The Go6150 would give a slightly better performance. I believe the Go6150 has a faster core clock, more pipelines or shaders, and supports shader model 3.0...
 
There are 3 versions of the ATI Xpress 200M:

1) Xpress 200M / X200 for Intel:
Slow 350MHz core, slow shared memory, and has 2 pixel pipelines and 2 vertex pipelines. Based on the X300 GPU. This is the worst one.

2) Xpress 200M / X200 for AMD:
Slow 350MHz core, slow shared memory, and has 4 pixel pipelines and 2 vertex pipelines. Based on the X300 GPU. Pretty good integrated GPU.

3) Xpress 200M / X200 for AMD with 128MB Dedicated VRAM:
Slow 350MHz core, fast dedicated memory, and has 4 pixel pipelines and 2 vertex pipelines. Based on the X300 GPU. Best GPU, since it has dedicated memory instead of shared like all the rest.

The Xpress 200M was later tweaked with a faster clock speed and marketed as the 1100, then further tuned and marketed as the 1150. It was then replaced by the even faster 1250 and 1270's, which are based on the X700.

Then you have the 6150. There are 3 main variants of this family.

The 6100, the 6150 (with 2 pixel pipelines), and the 6150 (with 4 pixel pipelines). Most laptops that use the 61** GPU are the 4 pixel pipelines and 1 vertex pipeline variants. It uses shared memory, but it has a much faster clock speed of 475MHz. The 6100 is a slower variant (running at 425MHz) and has less video features- but is pretty much the same. There are no 6150's to my knowledge that come with dedicated VRAM in notebooks.

I happen to own two laptops that have these two GPU's (both use shared memory). One is in a Compaq Presario V2000Z, and it uses an Xpress 200M (AMD) with shared memory. The other is in an HP Pavilion DV6000Z, and it uses a GeForce Go 6150 (4 pixel pipeline variant). They are very similar in performance, but the 6150 comes out on top. If you are lucky enough to be looking at a X200 with dedicated graphics, choose that over all of these. It will provide much better performance.

Hope this helps :).
 
Thanks buddy, that does help. The thing is that I had a Compaq V5000 notebook (3300+ sempron) with the X200M; it said 128MB memory and took 128MB out of my ram at all times. I sold that notebook to get the Presario F500 with Athlon X2 and go6150. This new one cost tme 50 dollars to upgrade (106 with tax) so I wanted to know if i got ripped off or not.
The go6150 takes 64mb out of my RAM at all times, but in the dxdiag display tab it says "approx total memory 281MB".

I was also thinking that if the RAM is faster (DDR 333 for the old one, DDR2 533 for the new one) it will have better performance.
 
Your F500 with Go 6150 (along with it's dual core Tyler) should provide better performance all over. The V5000Z also uses the old desktop Socket 754, so you would never be able to upgrade to a mobile X2 if you stuck with it. Your new F500 uses Socket S1 (much better).

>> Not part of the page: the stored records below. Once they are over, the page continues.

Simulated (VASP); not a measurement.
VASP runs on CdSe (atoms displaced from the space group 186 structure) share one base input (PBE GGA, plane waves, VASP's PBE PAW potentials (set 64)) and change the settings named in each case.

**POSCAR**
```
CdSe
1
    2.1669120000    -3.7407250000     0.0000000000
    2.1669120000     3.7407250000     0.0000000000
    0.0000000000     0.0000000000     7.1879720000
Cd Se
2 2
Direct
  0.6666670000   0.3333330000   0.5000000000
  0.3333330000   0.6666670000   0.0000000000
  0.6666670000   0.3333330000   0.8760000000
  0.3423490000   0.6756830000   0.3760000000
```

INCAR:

To bump up your VRAM size, go to BIOS (press F10 at startup), go to the System Configuration tab, and then next to VRAM size, change it to 128MB. Then press F10 to save, exit, and restart. It reads "approx total memory 281MB" because that's how much Vista can totally allocate to your video card (including what is set in BIOS). Mine reads 394MB, with 128MB allocated all the time. So if you game, it might be a good idea to increase it (if you have the RAM to spare).

So for $106, I think you got a good deal on your upgrade.
 
The X700, even with hypermemory (which I don't think they make non-discrete X700's for mobile platforms), would still kill everything else since it has 8 pixel pipelines (and 6 vertex pipelines). Speedwise, it's exactly the same as the X200 (clock is much slower than 6150), but those extra pipes really open things up.

The X550 on the other hand is certainly also a step up from the 6150, but I think those are mainly low-end desktop cards (beefed up PCI-e versions of 9600's). I don't think the X550 is being used in notebooks.

Just about anything modern with dedicated VRAM should be able to outperform any mobile integrated graphics card that's out there (no matter how sucky it is, because integrated graphics are already the lowest of the low).